The Flyers announced the signings of two restricted free agents on Monday. Noah Cates signed a two-year deal worth $2.625 million AAV, avoiding arbitration. Cam York signed a two-year deal as well, with a $1.6 million AAV.
Cates and York have been widely talked about as key pieces of the future. Cates turned heads in his rookie season by assuming a heavy workload, even drawing some votes for the Selke Trophy. York did not start the season with the Flyers, but stayed up in the NHL after his call-up in December and also assumed a greater role throughout the remainder of the season.
Even while in a rebuild, why wouldn’t the Flyers commit long-term to two players that they feel have years ahead of them in Philadelphia? The answer is the current cap reality that is happening in the NHL.
Bridge Deals Popular Throughout the NHL
Since the open of free agency on July 1, 244 total contracts, both standard and 35+, have been signed. Of the 244, only 27 contracts were for three years or more.
In addition, only 52 players that signed since the start of July have an AAV over $2 million. That number drops to 31 players with an AAV over $3 million, and just 16 players with an AAV over $4 million.
The clear message: there are bigger things ahead in the market for NHL players. The flat salary cap did this. It led players to place bets on themselves, at all stages of their careers, for the opportunity to hit the market again in just a handful of seasons.
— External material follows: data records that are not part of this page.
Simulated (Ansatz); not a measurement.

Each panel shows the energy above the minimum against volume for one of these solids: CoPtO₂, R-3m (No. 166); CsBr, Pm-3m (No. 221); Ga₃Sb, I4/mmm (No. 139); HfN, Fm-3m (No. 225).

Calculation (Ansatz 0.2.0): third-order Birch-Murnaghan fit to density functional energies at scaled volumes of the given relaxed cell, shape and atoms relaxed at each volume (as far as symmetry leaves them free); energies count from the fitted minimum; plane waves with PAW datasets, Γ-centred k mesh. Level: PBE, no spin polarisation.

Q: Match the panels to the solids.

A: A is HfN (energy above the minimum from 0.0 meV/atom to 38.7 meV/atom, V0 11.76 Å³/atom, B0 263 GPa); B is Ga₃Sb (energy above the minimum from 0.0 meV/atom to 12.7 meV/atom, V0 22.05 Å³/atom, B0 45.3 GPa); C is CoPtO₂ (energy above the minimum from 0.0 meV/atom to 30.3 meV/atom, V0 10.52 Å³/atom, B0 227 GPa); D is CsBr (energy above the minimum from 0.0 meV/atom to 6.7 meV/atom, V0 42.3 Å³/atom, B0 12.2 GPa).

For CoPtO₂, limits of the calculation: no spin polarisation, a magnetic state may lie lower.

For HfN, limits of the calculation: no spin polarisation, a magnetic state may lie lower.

Playing the Long Game for Salary Cap Increases
The salary cap is anticipated to rise from $83.5 million this season to $87.5 million next season, prior to 2024-25. Prior to the 2025-26 season, the jump is expected to get the salary cap to $92 million.
If the Flyers had it their way, they would likely avoid the massive contract extensions for Cates and York, but maybe go somewhere down the middle – think of Joel Farabee’s five-year, $5 million AAV contract extension from a few offseasons ago as a good example.
It would give the team some added security for the long-term. It would give the player a noticeable pay increase at the start of the deal that would ultimately blend in as market value when it reaches its peak.
Instead, this is likely the reason Cates filed for arbitration. The Flyers, notably head coach John Tortorella, really liked the play from Cates in his rookie season, and they feel he is only scratching the surface on his potential. It should have been no problem in their eyes to give him much more than two years on a new contract.
That’s where the player comes in, and the majority of the players in the league due for new contracts are choosing this path, to take the short-term pay cut at a chance for a long-term payday down the road.
Reaching an Agreement
For now, both deals are certainly fair. It gives the Flyers the chance, in another two years, to negotiate with Cates and York as restricted free agents again, rather than entering their UFA years. It keeps both sides on peaceful terms in the negotiation process, ironing out these contracts so quickly with so much time prior to the start of the 2023-24 season.
However, the savings the Flyers may be getting now could still catch up with them later if Cates or York or both find their stride and deliver at a high level that warrants the big payday. In this reality for the majority of players in the NHL, it is a chance both team and player are willing to take.